Asynchronous Python [Part 1]: Mastering GIL, Multithreading, and Multiprocessing

Introduction - Stepping into Asynchronous Python

Asynchronous programming introduces a paradigm shift by allowing actions to occur independently of one another (rather than needing to wait for one activity to complete before moving on to the next). The ability to conduct operations concurrently can dramatically increase the speed of our programs, whether it's handling multiple network connections, processing big volumes of data, or building responsive user interfaces. In this article, we will unpack the beauty of asynchronous programming in Python, demystifying difficult concepts while keeping it delightfully simple.

Key Terms - Unpacking the Python Asynchronous Glossary

Before we go into the details, let's define some key technical terms:

Synchronous (sync): actions occur sequentially, one after another. This aligns with the traditional programming approach where each line of code executes in the order it's written.
Asynchronous (async): in contrast to synchronous actions, asynchronous actions defy a fixed chronological order. They can occur independently or in an arbitrary sequence, introducing a dynamic and responsive programming paradigm.
Concurrency: the ability of programs to execute tasks in varying orders every time the program runs without affecting the outcome.
Parallelism: simultaneous execution of two or more tasks, genuinely occurring in parallel utilizing multiple resources at once.
Multitasking: executing tasks one at a time, rapidly switching between them to create the illusion of simultaneous execution.
- Preemptive Multitasking:
  - Definition: Employed by Linux and most modern OS, preemptive multitasking grants the kernel complete control over the time each process is allowed to run.
  - Mechanism: The kernel can preempt a process if it runs for an extended period, ensuring fair allocation of CPU resources among various tasks.
- Cooperative Multitasking:
  - Definition: In contrast, cooperative multitasking relies on processes voluntarily yielding control to the operating system.
  - Mechanism: A process retains control until it willingly passes it to the operating system, which may lead to uneven distribution of resources if a process does not cooperate.
Thread: the fundamental code execution unit capable of operating independently in one of the computer's cores.
Process: Comprises one or more threads and includes necessary resources (shared among threads) like network connections, input devices, or specific cores for thread execution.
GIL (Global Interpreter Lock): A crucial resource (mutex) in any Python program that is unique to each Python process. It ensures that only one thread at a time runs Python bytecode, influencing how Python manages concurrent threads.
CPU Bound Tasks: operations that primarily rely on the computational power of the CPU. These tasks involve complex calculations, data processing, and mathematical operations where the CPU is the bottleneck.
I/O Bound Tasks: operations that spend a significant amount of time waiting for input/output operations to complete. These tasks include file operations, network requests, and database queries where the CPU is often idle while waiting for external resources.

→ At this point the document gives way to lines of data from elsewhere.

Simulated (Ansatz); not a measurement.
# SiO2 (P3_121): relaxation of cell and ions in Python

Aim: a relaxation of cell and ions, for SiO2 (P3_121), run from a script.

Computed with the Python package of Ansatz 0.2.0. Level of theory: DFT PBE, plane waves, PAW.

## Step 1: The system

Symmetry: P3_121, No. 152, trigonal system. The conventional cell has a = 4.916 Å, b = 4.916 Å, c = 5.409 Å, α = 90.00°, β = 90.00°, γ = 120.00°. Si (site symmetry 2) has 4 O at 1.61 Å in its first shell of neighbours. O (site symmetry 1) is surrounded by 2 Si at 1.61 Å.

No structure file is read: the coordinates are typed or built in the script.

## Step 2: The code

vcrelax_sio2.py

The GIL - Decoding the Global Interpreter Lock

What is the GIL (Global Interpreter Lock) and why does it exist in Python?

The GIL, or Global Interpreter Lock, is a mechanism in CPython (the reference Python interpreter) that ensures only one thread executes Python bytecode at a time. The GIL prevents race conditions and ensures thread safety.

This lock is necessary to manage dynamic memory in CPython, as its memory management is not thread-safe. The GIL prevents multiple threads from concurrently running Python code to avoid potential issues like race conditions and deadlocks related to memory management.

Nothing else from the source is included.